The low-cost Digital Green initiative in India prepares video DVDs of live demonstrations of agricultural practices by experts to be distributed among small farmers in remote areas. By building on existing social linkages, the initiative is ten times more cost effective in disseminating good farming practices for higher productivity.

Indian agriculture currently faces the twin challenges of meeting the rising food demand of an increasing population in a sustainable manner and making the best use of the available resources and technology for enhancing the production and productivity of the agricultural sector. 

The very nature of Indian agriculture has been based on change- increasing resource (land and water, mainly) degradation, changes in demand and consumption pattern etc. Farmers require a different type of support, like training, problem-solving consultancy, marketing advice etc., to deal with these changes in agricultural practices. 

At the same time, there is ample evidence in India to suggest that increasing debts and declining returns have led some farmers to make desperate choices including selling their land below market rates and even suicide. A major problem lies in the dearth of adequate knowledge about farming itself, which leads to poor decision-making.

A popular method used for reducing this knowledge gap is agricultural extension wherein extension agents impart farming practices and techniques to farmers through individual interaction.

In this context, started in 2009, Digital Green seeks to build on existing agricultural extension programmes by combining social organisation and technology. The Digital Green approach involves the use of videos for disseminating information about agricultural techniques that farmers can easily adopt in order to increase their productivity.

However, agricultural extension programmes are fraught with problems and, combined with the ever-more  complex nature of Indian agriculture, their actual impact varies greatly. This approach has problems of scale because of the huge number of staff required to support the programmes. Extension officers tend to restrict their interactions to the richer, larger-scale farmers in each village, who are typically more inclined to experiment with new inputs. Extension systems aim to use these farmers as models, but the field staff is hardly able to showcase the progression of these farmers to wider audiences due to social and resource limitations.

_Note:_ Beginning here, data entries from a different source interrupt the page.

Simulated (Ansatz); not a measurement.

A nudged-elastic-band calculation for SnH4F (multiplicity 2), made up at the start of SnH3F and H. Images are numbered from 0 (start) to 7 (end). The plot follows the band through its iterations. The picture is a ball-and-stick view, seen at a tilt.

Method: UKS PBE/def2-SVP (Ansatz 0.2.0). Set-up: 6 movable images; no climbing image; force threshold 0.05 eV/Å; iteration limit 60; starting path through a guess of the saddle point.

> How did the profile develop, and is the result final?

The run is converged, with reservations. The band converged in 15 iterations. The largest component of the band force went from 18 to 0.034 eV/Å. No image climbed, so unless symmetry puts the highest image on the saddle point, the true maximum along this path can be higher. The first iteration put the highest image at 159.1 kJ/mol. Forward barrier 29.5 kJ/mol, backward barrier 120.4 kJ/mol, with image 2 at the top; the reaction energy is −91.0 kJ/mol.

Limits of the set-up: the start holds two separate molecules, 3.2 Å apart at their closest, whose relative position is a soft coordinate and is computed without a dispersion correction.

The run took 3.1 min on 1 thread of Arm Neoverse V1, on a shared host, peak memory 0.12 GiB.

Against this backdrop, Digital Green uses simple and cost-effective technology tools for agricultural extension. It uses video to disseminate agricultural practices making use  of cost-realistic technologies, which include TVs and DVD players to do so. The main stakeholders of this approach are Digital Green, local partner organizations and the farmers.

The video-based content reduces the need for expert help for each farmer. The videos are localised to a region and cater to the agricultural practices particular to that region. The strength of the DG system lies in the way the videos are used, and the way it employs natural social dynamics to augment a single worker’s ability to evangelise agricultural practices.

Digital Green partners with local organizations that are already working on agricultural extension programmes. Currently, it is operating in 5 states and partners with 7 organizations. With more than 1650 videos in its database and a reach over 58,000 farmers, Digital Green today is ten times more effective, per dollar spent, in converting farmers to better farming practices than traditional approaches to agricultural extension.